Similar to Chris, I took up piano lessons at an early age (7 years old I think) but there the similarity ends. Chris went on to be rather good at the keyboard whereas my musical career hit a wall at 11 and there it stayed. Still, I can read a bit of music and occasionally hit the correct notes so that can be useful at times. Whether I hit the notes in the right order is another matter altogether (thanks to Eric Morecombe for that one) and that’s why the instrumental side of Rogue Herries lies firmly with Chris and Son.

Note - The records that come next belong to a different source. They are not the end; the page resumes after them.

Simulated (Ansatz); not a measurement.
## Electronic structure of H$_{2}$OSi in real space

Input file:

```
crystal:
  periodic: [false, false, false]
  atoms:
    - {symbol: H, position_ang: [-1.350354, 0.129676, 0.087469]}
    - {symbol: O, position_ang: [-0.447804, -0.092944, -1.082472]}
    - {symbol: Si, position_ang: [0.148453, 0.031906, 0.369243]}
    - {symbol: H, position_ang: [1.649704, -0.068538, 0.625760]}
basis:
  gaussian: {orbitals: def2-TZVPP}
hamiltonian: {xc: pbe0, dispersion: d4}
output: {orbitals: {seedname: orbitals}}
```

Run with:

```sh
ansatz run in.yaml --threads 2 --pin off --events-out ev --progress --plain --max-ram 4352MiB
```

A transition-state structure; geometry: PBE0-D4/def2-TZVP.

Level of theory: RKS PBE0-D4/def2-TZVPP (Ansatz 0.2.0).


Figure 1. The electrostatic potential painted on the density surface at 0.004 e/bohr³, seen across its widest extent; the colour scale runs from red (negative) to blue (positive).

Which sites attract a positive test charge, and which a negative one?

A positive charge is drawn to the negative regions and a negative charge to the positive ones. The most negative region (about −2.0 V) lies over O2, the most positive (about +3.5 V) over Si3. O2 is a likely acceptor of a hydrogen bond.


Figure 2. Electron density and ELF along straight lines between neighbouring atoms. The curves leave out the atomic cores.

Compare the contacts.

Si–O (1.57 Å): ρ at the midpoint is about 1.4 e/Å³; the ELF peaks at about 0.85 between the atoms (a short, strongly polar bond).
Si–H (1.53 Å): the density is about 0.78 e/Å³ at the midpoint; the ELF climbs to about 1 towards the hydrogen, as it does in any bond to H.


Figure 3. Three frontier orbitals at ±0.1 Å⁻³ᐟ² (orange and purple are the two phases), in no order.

My mediocre academic performance at school (where I met Dick) led to a period (fart) at Bath Technical College where Dick and I both met Chris and forged a long-term and firm friendship. The essence of Rogue Herries was created at that time during numerous late night “sessions” at my home where Chris gave my piano a treat by playing it as it should be played. Sometimes, a late night “sesh” would be cut short by my irate mother who, woken up by our splendid rendition of “Thank you for Being a Friend”, would come into the front room proclaiming that the piano is a “percussive instrument darling” and that would be that. How we managed to keep straight faces is anyone’s guess. In fact, we didn’t and somewhere is a tape of one of these rather rude interruptions where you can just hear the three of us young lads trying to stifle cheeky laughter. This wasn't helped by Chris asking me to keep the tea lady out of the room! I don’t think the numerous bottles of Natural Dry Cider helped with our impertinence but it sure helped the vocal cords.

As we all went our separate ways career wise, and after I spent a few fun but dead years in the civil service, I found a niche in mental health and completed a nurse training course followed by a psychology degree. This led to a career in mental health research and evaluation which I pursued for many years until redundancy was forced upon me in 2006. As with many challenges in life this disappointment eventually became an opportunity as very soon after I embarked on helping to set up a charity with my life partner, which we now run to this day.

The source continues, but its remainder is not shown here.